Judge Rosemary Collyer of the United States District Court for the District of Columbia ruled this afternoon that the House of Representatives could pursue a legal action — had “standing” to use legal parlance — against a representative of the Obama administration for illegally spending money to fund a key part of the Affordable Care Act: cost sharing reductions. The judge did not decide the merits of the claim brought by the House of Representatives, noting that the Obama administration hotly dispute the allegations made by the House.

The judge’s ruling today is of great significance to the future of the Affordable Care Act.   If the House of Representatives prevails on the merits of its claim — which is that Congress appropriated no money to pay insurance companies billions of dollars to provide about 6 million  Americans with policies with much richer benefits than they otherwise would have been entitled to —  the future of the ACA will be cast in doubt.  It will likewise label members of the Obama administration as having undermined the Constitutional structure  and, as I have discussed elsewhere, conceivably expose those spending  and receiving the money illegally to criminal penalties. Success by the House in this lawsuit will not just threaten policies in states that failed to establish their own Exchanges, but health insurance policies purchased on Exchanges in all 50 states. The kicker is that many individuals had believed that the “standing barrier” was pretty strong but that, if it could ever be pierced, the House had a very strong case on the merits.The language of Judge Collyer in her opinion fortifies the House’s position.

I have written about this issue several times. See here and here.  Let me provide a summary. From all appearances, Congress did not directly appropriate money for a critical part of Obamacare that keeps premiums low: the cost sharing subsidies created by section 1412 of the law and now codified at 42 U.S.C.  § 18071.  The idea of this provision is that poorer purchasers can purchase a policy for “Silver” prices that ordinarily would have 30% cost sharing, but receive a policy that provides anywhere from “Silver plus” (27%) to “Platinum-plus” (6%) levels of cost sharing.  This way, lower-middle-class people can get a policy that they might be able to afford without much of its purpose being undone by hefty deductibles and copays.

It appears clear that Congress at least strongly contemplated that provision of these extra benefits to the poor would come not from higher prices for policies paid by wealthier purchasers on the individual exchange.  Instead, the federal treasury would pay the insurers for the extra costs they incurred in offering these more generous variants of the policy. And it appears that the Obama administration has been making such payments to insurers, even if the amount of the payments — potentially in the billions —  has not been made clear.  The problem, as outlined at some length in Judge Collyer’s opinion, is that Congress never actually made a specific appropriation to fund the cost sharing reductions.

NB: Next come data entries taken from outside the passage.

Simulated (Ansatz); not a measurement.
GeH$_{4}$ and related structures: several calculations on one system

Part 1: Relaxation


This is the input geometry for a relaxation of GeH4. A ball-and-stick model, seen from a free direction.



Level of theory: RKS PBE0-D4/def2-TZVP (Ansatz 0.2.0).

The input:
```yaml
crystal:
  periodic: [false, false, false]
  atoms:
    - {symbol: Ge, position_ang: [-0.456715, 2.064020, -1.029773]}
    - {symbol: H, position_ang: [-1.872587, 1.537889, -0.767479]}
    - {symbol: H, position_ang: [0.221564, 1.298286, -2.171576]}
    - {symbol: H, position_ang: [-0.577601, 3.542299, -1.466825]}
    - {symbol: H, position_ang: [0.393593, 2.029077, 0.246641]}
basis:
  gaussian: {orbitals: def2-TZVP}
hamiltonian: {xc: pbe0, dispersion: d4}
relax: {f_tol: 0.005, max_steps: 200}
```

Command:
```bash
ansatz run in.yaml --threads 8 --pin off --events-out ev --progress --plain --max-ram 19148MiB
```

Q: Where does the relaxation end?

What Judge Collyer says quite clearly in her opinion in United States House of Representatives v. Burwell  is that mere contemplation to fund is not enough.

Appropriation legislation “provides legal authority for federal agencies to incur obligations and to make payments out of the Treasury for specified purposes.” Id. at 13. Appropriations legislation has “the limited and specific purpose of providing funds for authorized programs.” Andrus v. Sierra Club, 442 U.S. 347, 361 (1979) (quoting TVA v. Hill, 437 U.S. 153, 190 (1978)). An appropriation must be expressly stated; it cannot be inferred or implied. 31 U.S.C. § 1301(d). It is well understood that the “a direction to pay without a designation of the source of funds is not an appropriation.” U.S. Government Accounting Office, GAO-04-261SP, Principles of Federal Appropriations Law (Vol. I) 2-17 (3d ed. 2004) (GAO Principles). The inverse is also true: the designation of a source, without a specific direction to pay, is not an appropriation. Id. Both are required. See Nevada, 400 F.3d at 13-14. An appropriation act, “like any other statute, [must be] passed by both Houses of Congress and either signed by the President or enacted over a presidential veto.” GAO Principles at 2-45 (citing Friends of the Earth v. Armstrong, 485 F.2d 1, 9 (10th Cir. 1973); Envirocare of Utah Inc. v. United States, 44 Fed. Cl. 474, 482 (1999))

Judge Collyer also appears clear that Congress never appropriated any money for the Cost Sharing Reductions.

Finally on January 17, 2014, the President signed the Consolidated Appropriations Act for 2014, Pub. L. 113-76, 128 Stat. 5 (2014). That law similarly did not appropriate monies for the Section 1402 Cost-Sharing Offset program.8 Indeed, the Secretaries have conceded that “[t]here was no 2014 statute appropriating new money” for the Section 1402 Cost-Sharing Offset program. 5/28/15 Tr. at 27.

 

And all of this spells big time trouble.  Judge Collyer emphatically rejected the argument that the executive branch could increase its power by spending money Congress had not actually appropriated by using “standing doctrine” to prevent anyone from challenging the increased spending.

Once the nature of the Non-Appropriation Theory is appreciated, it becomes clear that the House has suffered a concrete, particularized injury that gives it standing to sue. The Congress (of which the House and Senate are equal) is the only body empowered by the Constitution to adopt laws directing monies to be spent from the U.S. Treasury. See Dep’t of the Navy v. FLRA, 665 F.3d 1339, 1348 (D.C. Cir. 2012) (“Congress’s control over federal expenditures is ‘absolute.’”) (quoting Rochester Pure Waters Dist. v. EPA, 960 F.2d 180, 185 (D.C. Cir. 1992)); Nevada v. Dep’t of Energy, 400 F.3d at 13 (“[T]he Appropriations Clause of the U.S. Constitution ‘vests Congress with exclusive power over the federal purse’”) (quoting Rochester, 960 F.2d at 185); Hart’s Adm’r v. United States, 16 Ct. Cl. 459, 484 (1880) (“[A]bsolute control of the moneys of the United States is in Congress, and Congress is responsible for its exercise of this great power only to the people.”), aff’d sub nom. Hart v. United States, 118 U.S. 62 (1886). Yet this constitutional structure would collapse, and the role of the House would be meaningless, if the Executive could circumvent the appropriations process and spend funds however it pleases. If such actions are taken, in contravention of the specific proscription in Article I, § 9, cl. 7, the House as an institution has standing to sue.

(emphasis added)

So, we shall see. There is more to the Judge’s ruling and more to the lawsuit.  Today’s ruling, however, revives the specter of the judicial branch reducing the likelihood that the Affordable Care Act can achieve the objectives of its supporters.

 

Note:  Kudos to Sarah Kliff and Andrew Prokop, who, though I do not think they share my views on the ACA generally, have nonetheless written (really swiftly!) a good article on today’s ruling.